Designing for Voice Interfaces

Published in

Russell Andlauer's Pixel Playground

10 min readApr 29, 2018

My foray into voice experience design brought about a lot of challenges and opportunities to learn and grow as a designer. The lack of a visual interface posed some unique difficulties that forced me to design differently than I normally would. Even though I had to think of things in a different way, the voice experience design process parallels the traditional user experience design methodology in a number of ways. Here is my journey into voice design.

Alexa Design Basics

This year I have been trying to incorporate voice interfaces as much as I can into my daily life. I have used the Google Voice Assistant on my phone and Microsoft’s Cortana on my desktop PC. The main voice platform I have focused on though is the Amazon Alexa. I purchased an Echo Dot at the beginning of the year and I developed a skill prototype for the device. A skill is the Alexa equivalent of an app to a phone.

The two primary components of an Alexa skill are intents and utterances. An intent is what the user wants Alexa to do. This could be something like looking up movie showtimes at a theater. An utterance is what the user actually says to Alexa. For example, “Alexa, when is the Avengers playing?”

Another component of Alexa skills are slots. These are containers that can be a large variety of options. Let’s say there is a skill for ordering pizza. There could be a slot for the size of the pizza because there could be several options. Someone could say things like, “Order a small pizza”, “Order a medium pizza”, or “Order a large pizza.” Slots enable the skill developer to create an utterance, “Order a {size} pizza” instead of creating as many utterances as there are sizes of pizzas. When you are designing an Alexa skill you already have to map a large number of utterances to most intents. Slots greatly reduce the quantity of utterances you need.

The UX of Voice

Even though you typically aren’t designing with a visual interface in mind, voice interface design is still similar. There are times when the voice interaction model complements the visual one, but I haven’t designed for both yet.

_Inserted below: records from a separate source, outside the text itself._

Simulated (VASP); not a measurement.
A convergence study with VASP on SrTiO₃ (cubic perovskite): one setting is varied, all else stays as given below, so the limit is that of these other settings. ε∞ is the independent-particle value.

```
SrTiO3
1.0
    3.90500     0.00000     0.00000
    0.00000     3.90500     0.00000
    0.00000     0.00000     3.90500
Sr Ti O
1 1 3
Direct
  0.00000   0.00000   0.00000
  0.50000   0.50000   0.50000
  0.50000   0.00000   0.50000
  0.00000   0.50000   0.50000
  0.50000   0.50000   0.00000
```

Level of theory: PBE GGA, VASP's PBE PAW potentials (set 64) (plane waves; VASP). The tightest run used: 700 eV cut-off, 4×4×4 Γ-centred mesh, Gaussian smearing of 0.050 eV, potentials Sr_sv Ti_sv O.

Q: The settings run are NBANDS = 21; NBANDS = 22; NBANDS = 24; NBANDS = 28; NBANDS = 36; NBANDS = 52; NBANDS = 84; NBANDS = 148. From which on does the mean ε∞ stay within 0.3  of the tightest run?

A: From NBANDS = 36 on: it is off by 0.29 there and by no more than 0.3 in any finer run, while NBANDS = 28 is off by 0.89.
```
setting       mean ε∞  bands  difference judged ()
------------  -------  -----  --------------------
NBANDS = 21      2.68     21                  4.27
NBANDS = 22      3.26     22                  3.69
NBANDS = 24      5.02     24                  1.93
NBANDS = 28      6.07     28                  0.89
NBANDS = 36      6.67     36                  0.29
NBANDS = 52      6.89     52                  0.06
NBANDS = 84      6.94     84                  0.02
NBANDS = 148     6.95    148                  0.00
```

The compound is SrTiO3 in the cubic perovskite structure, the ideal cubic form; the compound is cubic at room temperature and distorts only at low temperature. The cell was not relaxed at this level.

The first step when designing a skill is to write out use cases. These are similar to user stories. These could be things such as, “User orders a pizza.”, “User picks pizza toppings.”, and “User enters payment information.”

Next, you want to start practicing a few use cases out loud, either alone or with a coworker. This is a low time investment activity and it gets the ideas more organized. It’s kind of like how you sketch when designing a web page — it’s one of the first steps you do.

After you have rehearsed some use cases, it’s time to start writing scripts. I prefer to do mine in Google docs because it’s easy to share and collaborate with others. As for the scripts themselves, they are just a back and forth between the user and Alexa.

I start by writing a “happy path” for the user to take through the skill. This way I can focus on getting an idea for the flow of the skill before worrying about error handling and flow diagrams. After I’ve created a rough draft of a few scripts, I edit them to follow best practices for voice. I use both Amazon and Google’s guidelines which can be found here.

Amazon: https://developer.amazon.com/designing-for-voice/

Google: https://developers.google.com/actions/design/

Once you have made some changes to your scripts based on best practices, it is a good time to act out the scripts and review them with a colleague. The next step is to prepare to build your skill with Amazon’s Developer Services.

In order to do that you need to create a spreadsheet with the skill info, intents, slots, and utterances listed. Again, it’s best to do this using Google Docs. After doing this, it’s a good time to create a flow chart to cover the multiple paths a user can take through your skill. Next, you could create a medium-fidelity prototype in a web app called Sayspring.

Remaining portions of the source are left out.